Does Uber Compensate for Accidents?

Does Uber Compensate for Accidents?

Transportation, like practically every other industry, has changed quite a bit in response to the internet, smartphone availability, and millennials’ needs. The gig economy is here to stay, as explains. And one of its most popular practices, ride-sharing, is gaining new customers every day.

Customers love the fact that ridesharing is cheaper than using a taxi, and often much faster. Not to mention the fact that they can easily request a ride by using the company’s app! However, along with all of this convenience, the gig economy also brings up quite a few questions.

One of those questions is “What happens when I’m injured in an Uber accident?”, which our friends at The Dominguez Firm, a top Los Angeles Uber accident lawyer, will help us answer.

Is the Uber Driver’s Vehicle Considered a Commercial Vehicle During a Ride?

When you’re injured in an accident when driving or riding in a non-commercial situation, you know that the drivers’ insurance will most likely compensate you, whether it’s your own or the other party’s. If you’re taking traditional commercial transportation, like a taxi, you know that the company’s insurance will help you out. 

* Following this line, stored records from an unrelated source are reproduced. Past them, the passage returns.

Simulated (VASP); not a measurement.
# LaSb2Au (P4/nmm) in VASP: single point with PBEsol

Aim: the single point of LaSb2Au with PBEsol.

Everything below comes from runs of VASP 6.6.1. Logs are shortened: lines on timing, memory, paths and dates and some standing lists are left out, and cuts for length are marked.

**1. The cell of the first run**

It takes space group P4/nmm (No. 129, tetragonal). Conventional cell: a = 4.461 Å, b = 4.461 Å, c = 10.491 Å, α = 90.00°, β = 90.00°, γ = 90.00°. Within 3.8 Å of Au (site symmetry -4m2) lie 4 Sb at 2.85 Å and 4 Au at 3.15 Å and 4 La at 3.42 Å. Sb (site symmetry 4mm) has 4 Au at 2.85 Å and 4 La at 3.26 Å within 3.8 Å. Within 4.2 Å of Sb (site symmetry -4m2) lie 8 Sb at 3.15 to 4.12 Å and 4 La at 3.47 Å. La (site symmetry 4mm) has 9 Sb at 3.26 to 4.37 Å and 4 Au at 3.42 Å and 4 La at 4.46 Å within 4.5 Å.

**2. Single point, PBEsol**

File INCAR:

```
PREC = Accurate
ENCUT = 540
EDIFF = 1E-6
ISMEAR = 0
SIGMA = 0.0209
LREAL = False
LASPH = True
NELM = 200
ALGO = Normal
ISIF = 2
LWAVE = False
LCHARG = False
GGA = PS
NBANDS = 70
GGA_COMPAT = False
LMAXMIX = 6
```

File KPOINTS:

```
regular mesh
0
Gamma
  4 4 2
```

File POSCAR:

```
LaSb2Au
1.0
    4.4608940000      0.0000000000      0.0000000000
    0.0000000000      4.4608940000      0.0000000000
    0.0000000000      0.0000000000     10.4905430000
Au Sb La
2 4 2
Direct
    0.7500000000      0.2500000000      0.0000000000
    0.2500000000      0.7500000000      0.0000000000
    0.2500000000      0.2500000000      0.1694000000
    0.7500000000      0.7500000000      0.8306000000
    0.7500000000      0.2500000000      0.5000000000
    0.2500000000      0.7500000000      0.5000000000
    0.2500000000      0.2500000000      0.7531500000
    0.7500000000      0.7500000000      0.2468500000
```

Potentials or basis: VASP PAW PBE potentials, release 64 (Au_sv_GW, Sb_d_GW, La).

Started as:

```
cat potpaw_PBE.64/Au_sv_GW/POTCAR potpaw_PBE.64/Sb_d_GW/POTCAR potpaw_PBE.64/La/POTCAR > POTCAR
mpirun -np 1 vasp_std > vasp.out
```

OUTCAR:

But what happens when you’re in an Uber? After all, not only does the company not own the vehicle, it’s not really a commercial vehicle, right? Or is it? Does it become a commercial vehicle when the driver signs into the app? Or does it remain their personal vehicle? 

Unless the driver has registered their car as a commercial vehicle, it’s awfully murky.

There isn’t really a simple answer to this question because it’s one that lawmakers and insurance companies are still trying to figure out themselves. What is indisputable is the fact that the vehicle, mid-Uber-ride, is operating for a commercial purpose, and that matters quite a bit. 

Does Using the Car for Commercial Purposes Mean I’m Not Going to Be Covered?

Actually, in the early days of Uber, this was a real problem. Here’s why: Many personal auto insurance providers do not cover any period when the vehicle is being used for commercial activities. That meant that no, you weren’t covered at all during an Uber ride. 

This obviously posed a serious problem. Thankfully, Uber addressed it by getting their own insurance coverage, which covers you in the event of an accident. Also, many insurance companies have begun offering special rideshare policies, which help to cover the gray areas between personal and commercial use that are created by ridesharing. 

What Does Uber’s Insurance Cover?

If the accident occurs during a trip, property damage and injuries are covered up to $1 million. In addition, it also covers you if the other party isn’t insured—if the state legally requires uninsured driver coverage.

If it doesn’t, then it’s a good idea to get a ridesharing insurance plan that has it, just in case. If you maintain comprehensive/collision coverage on your vehicle via your traditional or ridesharing policy, Uber will also cover those damages up to the value of the vehicle. This coverage does have a $1,000 deductible, however. 

So, the good news is that if you are a passenger taking an Uber ride, your needs will almost certainly be fully covered. However, as a driver, the coverage varies significantly depending on what you were doing at the time.

For example, if you are signed in and waiting for a new customer, the coverage is reduced to $50,000 per person for injuries, with a limit of $100,000 per accident. Property damage is covered up to $25,000. 

Should All Drivers Get Ridesharing Insurance? 

For the most part, Uber’s insurance will cover as much or more than the average personal plan, so it’s not strictly necessary to get ridesharing insurance. However, if your state doesn’t require uninsured driver coverage, it’s worth thinking about.

The best thing you can do is contact your insurance agent. Send them a copy of Uber’s insurance coverage as provided by the company. Your agent will be able to look at both your plan and Uber’s plan and figure out if there are any serious gaps that need to be covered by an alternate type of insurance. 

With any luck, that answer will be “No.” But if comparing the policies reveals that you are vulnerable to being sued and lacking coverage in some common situation while working for Uber, you’ll be very happy that you went ahead and found out before an accident. 

After all, by the side of the road, after an accident is a really terrible time and place to find out that your insurance coverage wasn’t quite as good as you thought it was. 

If you are unlucky enough to get in an accident during an Uber ride, whether as a passenger or a driver, it’s a good idea to contact your personal or ridesharing car insurance company immediately. You’ll also want to contact Uber’s customer support through the app so that they are aware of the accident and can contact their insurance company.